|
The innovation is ready. The client system environment is ready. The change agents are ready and trained, and a careful, collaborative plan has been generated. Representatives of all the key stakeholders have been involved throughout the process, and are satisfied that this change--and the way its implementation will be managed--is in the best interests of their organization. Appropriate resources have been identified and acquired, and the innovation has performed well in a trial for the change team. The hard part is over, right?
Many change agents have walked away at this point, their fees collected, and added another "success" to their resume. Many would likely do so today. However, while all the milestones in the previous paragraph do set up an ideal situation for change (better than most of us will ever encounter!), the point where most innovations fail and are discontinued still lies ahead.

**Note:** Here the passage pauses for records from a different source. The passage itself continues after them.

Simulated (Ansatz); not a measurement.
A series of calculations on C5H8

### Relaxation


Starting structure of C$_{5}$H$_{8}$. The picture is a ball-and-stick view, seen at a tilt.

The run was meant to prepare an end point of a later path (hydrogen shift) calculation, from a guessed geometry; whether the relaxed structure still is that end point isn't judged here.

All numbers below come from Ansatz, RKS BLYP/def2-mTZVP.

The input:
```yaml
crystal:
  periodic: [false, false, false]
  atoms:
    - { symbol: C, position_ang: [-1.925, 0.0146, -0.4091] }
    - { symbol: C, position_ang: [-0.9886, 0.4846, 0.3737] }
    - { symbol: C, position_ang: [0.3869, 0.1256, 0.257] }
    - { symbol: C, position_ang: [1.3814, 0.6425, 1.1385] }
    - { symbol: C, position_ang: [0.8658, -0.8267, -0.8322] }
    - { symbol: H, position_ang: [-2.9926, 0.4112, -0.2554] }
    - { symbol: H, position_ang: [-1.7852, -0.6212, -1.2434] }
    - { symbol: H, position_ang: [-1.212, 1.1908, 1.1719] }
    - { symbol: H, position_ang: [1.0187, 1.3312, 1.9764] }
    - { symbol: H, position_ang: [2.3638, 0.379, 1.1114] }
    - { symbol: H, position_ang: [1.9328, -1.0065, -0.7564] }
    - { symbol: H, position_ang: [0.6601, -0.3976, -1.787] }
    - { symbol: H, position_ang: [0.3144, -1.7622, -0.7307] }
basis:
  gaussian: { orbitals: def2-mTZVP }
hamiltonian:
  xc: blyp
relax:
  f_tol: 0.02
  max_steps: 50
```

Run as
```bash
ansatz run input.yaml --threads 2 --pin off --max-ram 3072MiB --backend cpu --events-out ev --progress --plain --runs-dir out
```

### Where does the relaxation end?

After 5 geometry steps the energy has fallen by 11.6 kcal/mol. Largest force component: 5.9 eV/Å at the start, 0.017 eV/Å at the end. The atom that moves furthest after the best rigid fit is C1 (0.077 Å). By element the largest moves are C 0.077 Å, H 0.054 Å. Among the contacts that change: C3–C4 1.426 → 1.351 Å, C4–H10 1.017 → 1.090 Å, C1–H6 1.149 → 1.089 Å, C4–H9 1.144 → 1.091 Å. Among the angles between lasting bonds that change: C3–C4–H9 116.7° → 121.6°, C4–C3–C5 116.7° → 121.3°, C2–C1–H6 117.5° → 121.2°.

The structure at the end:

Ultimately, innovations are adopted (or rejected) at the system level--frequently, several system (or subsystem) levels--and at the individual level. Unfortunately for the change agent, no change team can ever be "representative enough" for the level of adoption described above to settle the matter--and no client system can ever be autocratic enough for a "decision from the top" to suffice. Each individual user will try the innovation in his own practice, and will make an independent adoption/rejection decision. If enough of these individual decisions go against an innovation--even in a system as centralized as the military--it will almost surely fail, even if only because it is plagued by a seemingly endless series of unexpected "glitches" (Ellsworth, 1998, p. 7). Understanding how these individual decisions operate, as well as the motives and uncertainties underlying them--and addressing those motives and uncertainties to achieve a favorable resolution--calls for a focus on the intended adopter couched in the context of the change effort as a whole.